The policy sent poverty rates among seniors in Ontario downwards, from the low 30s to 5%, and sparked a slew of ripple effects. “Food security went up, longevity went up, independence of the healthcare system in terms of needing long-term care, all those indicators went up,” said Segal. The program soon spread across the country.

Second, Marginal Revolution pointed to a new paper by David Price and Jae Song evaluating the Seattle-Denver Income Maintenance Experiment (SIME / DIME), which gave several thousand US families up to $25,900 in annual grants over 3 – 5 years in the 1970s.  Because of some program rules involving taxation of outside income, the average increase in an individual’s income during the treatment period was about $2400 annually.  The authors used data from the Social Security Administration to track the earnings of the experiment participants over the next 40 years.  Their findings are somewhat counterintuitive:

We find that treatment caused adults to earn an average of $1,800 less per year after the experiment ended. Most of this effect on earned income is concentrated between ages 50 and 60, suggesting that it is related to retirement. Treated adults were also 6.3 percentage points more likely to apply for disability benefits, but were not significantly more likely to receive them, or to have died. These effects on parents, however, do not appear to be passed down to their children: children in treated families experienced no significant effects in any of the main variables studied.

They find that treated adults were slightly less likely to work whilst receiving the grants, but no less likely in the period immediately after the program ended.  There’s some circumstantial evidence that the reduced lifetime earnings might have been caused by earlier retirement, although it’s also possible that time out of the labor force during the SIME / DIME program years led to lower wages afterwards.

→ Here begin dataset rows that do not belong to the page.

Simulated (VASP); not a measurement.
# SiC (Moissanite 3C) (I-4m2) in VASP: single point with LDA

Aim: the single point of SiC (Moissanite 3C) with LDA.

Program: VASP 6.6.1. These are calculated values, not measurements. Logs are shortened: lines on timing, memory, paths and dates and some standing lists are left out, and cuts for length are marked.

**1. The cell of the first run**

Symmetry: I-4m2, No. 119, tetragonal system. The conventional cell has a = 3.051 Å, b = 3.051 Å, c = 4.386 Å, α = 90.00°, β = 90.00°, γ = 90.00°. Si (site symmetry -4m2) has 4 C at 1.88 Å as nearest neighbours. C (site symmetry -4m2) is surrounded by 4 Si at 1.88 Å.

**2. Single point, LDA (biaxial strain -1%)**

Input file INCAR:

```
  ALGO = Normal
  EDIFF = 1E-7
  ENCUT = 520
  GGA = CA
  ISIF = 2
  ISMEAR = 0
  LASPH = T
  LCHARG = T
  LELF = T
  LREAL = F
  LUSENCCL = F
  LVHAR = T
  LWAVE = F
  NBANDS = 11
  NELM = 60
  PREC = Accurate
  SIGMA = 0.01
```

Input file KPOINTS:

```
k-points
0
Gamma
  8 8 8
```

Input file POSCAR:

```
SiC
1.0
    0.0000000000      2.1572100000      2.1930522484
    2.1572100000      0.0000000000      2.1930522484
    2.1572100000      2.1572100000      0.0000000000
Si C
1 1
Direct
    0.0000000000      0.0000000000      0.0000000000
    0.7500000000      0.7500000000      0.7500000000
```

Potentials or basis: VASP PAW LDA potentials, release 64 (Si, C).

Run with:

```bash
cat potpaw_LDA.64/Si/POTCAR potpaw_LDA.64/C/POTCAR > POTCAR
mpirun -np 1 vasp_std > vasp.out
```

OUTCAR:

For me, the headline point about this experiment was that it actively discouraged work effort during the program period by taxing non-grant income at marginal rates of 50% – 80%.  This is a bad design choice if you care about continued engagement with the labor market, and it’s not clear to me why the program’s designers made it.  At any rate, this is very different to most modern proposals for a universal basic income, which are intentionally not conditioned on recipients’ employment status.  If the drop in lifetime earnings was driven by time out of the labor market during the SIME / DIME program period, it should be clear that these results aren’t generalizable to UBI proposals which are employment-agnostic.  Of course, if the program lowered lifetime earnings due to early retirement instead, the concerns raised here may still be relevant.  I’m hard pressed to understand how receiving receiving an extra $2400 for 3 – 5 years in the 1970s would affect one’s retirement decisions potentially decades later, however.

 

Cash transfer programs aren’t just for low income countries

Eduardo Porter had a fantastic article in the NYT last week about the myth that welfare programs make their recipients lazy and entitled.  He highlights recent research from a team of MIT and Harvard economists which finds that cash transfer programs in low income countries don’t discourage people from working, and connects this to other studies which find the same result for American welfare programs.  In particular, most of the ostensible success of the 1990s welfare reforms were attributable to the strong economy, and poverty increased again with the recessions of the 2000s.  Meanwhile, pushing people off welfare probably led to worse outcomes for children who grew up in poverty.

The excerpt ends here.